The Maricopa County Board of Supervisors voted unanimously to approve a comprehensive‑plan amendment and a rezone that will allow up to 696 homes on the Goldhawk at the Preserve site, imposing a package of conditions aimed at water, septic, fire and cultural protections.

The Maricopa County Board of Supervisors voted unanimously to approve a major comprehensive-plan amendment and a rezoning for a development called Goldhawk at the Preserve, allowing up to 696 dwelling units on roughly 1,900 acres and imposing extensive conditions aimed at limiting impacts and protecting cultural resources.

Planning staff told supervisors the requests were a combination of a major general-plan amendment and a rezone. Tom Ellsworth, director of planning and development, said the comprehensive-plan change would modify the Goldfield Area Plan for about 1,728 acres and the rezoning applies to about 1,940 acres. He said the new request caps the project at 696 dwelling units, down from earlier entitlements that could have allowed as many as roughly 996 units. "This new request is a maximum of 696 dwelling units on the site," Ellsworth said.

Supporters and opponents said the vote matters because the site lies near tribal lands and the Verde River watershed and has a long entitlement history dating to the 1990s. Opponents — including attorneys and representatives of the Fort McDowell Yavapai Nation and the Salt River Pima Maricopa Indian Community — objected to water availability, the plan to use hundreds of on‑lot septic systems, wildfire protection and the risk of sedimentation affecting downstream resources. Larry Lazarus, representing the Fort McDowell Yavapai Nation, told the board "we cannot support the application as it's being presented today," citing water and septic contamination risks and asking for a dedicated replacement/inspection fund for septic systems.

The applicant, represented by attorney Wendy Bridal of the Barry Riddell law firm, said the proposal is a downzoning compared with entitlements from the 2000s and emphasized negotiated commitments. Bridal said the project will preserve about 70% of the land as natural desert open space, limit turf and average building envelopes of about 25,000 square feet. She described an assured‑water‑supply analysis for 731 acre‑feet, and outlined a homeowners‑association (HOA) structure she said would inspect and maintain septic systems with required inspections for the first 20 years and regular maintenance afterward. "I am essentially bringing you the most controversial downzoning that you're probably going to hear this year," Bridal said.

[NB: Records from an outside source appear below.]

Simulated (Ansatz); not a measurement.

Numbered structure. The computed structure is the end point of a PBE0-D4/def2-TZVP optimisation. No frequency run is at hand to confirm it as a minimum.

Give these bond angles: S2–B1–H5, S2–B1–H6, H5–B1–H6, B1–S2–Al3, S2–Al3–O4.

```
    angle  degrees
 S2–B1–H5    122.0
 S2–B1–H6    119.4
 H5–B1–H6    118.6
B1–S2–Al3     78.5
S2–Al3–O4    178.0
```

County staff noted the rezone includes a Rural‑43 RUPD (Reduced Urban Planned Development) designation but that the conditions require that any pre‑plat lot splits be built to Rural‑190 standards; the RUPD density limit will be enforceable through platting and conditions. Ellsworth told the board that a certificate of 100‑year water supply from the Arizona Department of Water Resources (ADWR) will be required at platting and that final plat approvals — which include traffic, drainage and water reviews — must be met before building begins.

Supervisors and technical speakers pressed applicants and staff on specific mitigations. The developer agreed to a condition that if previously undocumented archaeological or funerary items are discovered during construction, work within 100 feet must stop and the Fort McDowell Yavapai Nation and the Salt River Pima Maricopa Indian Community must be notified and given an opportunity to consult; that revised condition was read into the record by planning staff. Traffic and emergency‑access concerns prompted commitments to meet with Goldfield Ranch Fire District and to provide sufficient fire flow and storage; the applicant committed to sprinklering homes and installing hydrants near the entrance.

Opponents urged stronger protections. The Fort McDowell Yavapai Nation asked the board to require a centralized wastewater treatment plant rather than up to 700 septic systems; its counsel requested a $2.27 million inspection/replacement fund for septic systems if the board approved the zoning. Several nearby homeowners warned that HOAs historically can underfund infrastructure and said transferring lifelong septic‑system responsibility to an HOA could leave long‑term risks.

After public comment and questions, the board considered revised conditions provided in a staff memo and moved to approve both the comprehensive‑plan amendment and the rezoning with the updated conditions. The board chair and multiple supervisors said the decision reflected a legal choice to reduce likely density and to place enforceable conditions rather than leave the land open to uncontrolled split‑lot development under older entitlements.

The vote carried unanimously. The approvals include numerous conditions of approval (A through X in staff’s revised memo), requirements for final platting and ADWR certification of water supply, archaeological protections, septic‑system oversight by an HOA with inspection schedules and record‑sharing with the tribes, and a stipulation that any lot splits outside the approved plat must meet Rural‑190 standards.

Why it matters: The decision resolves a long, contentious entitlement process that neighbors and tribal nations said could affect groundwater, cultural sites and wildfire risk. Approving the rezone with detailed conditions has been presented by proponents as a legal path to lower density and greater protections than what opponents feared would occur under older entitlements.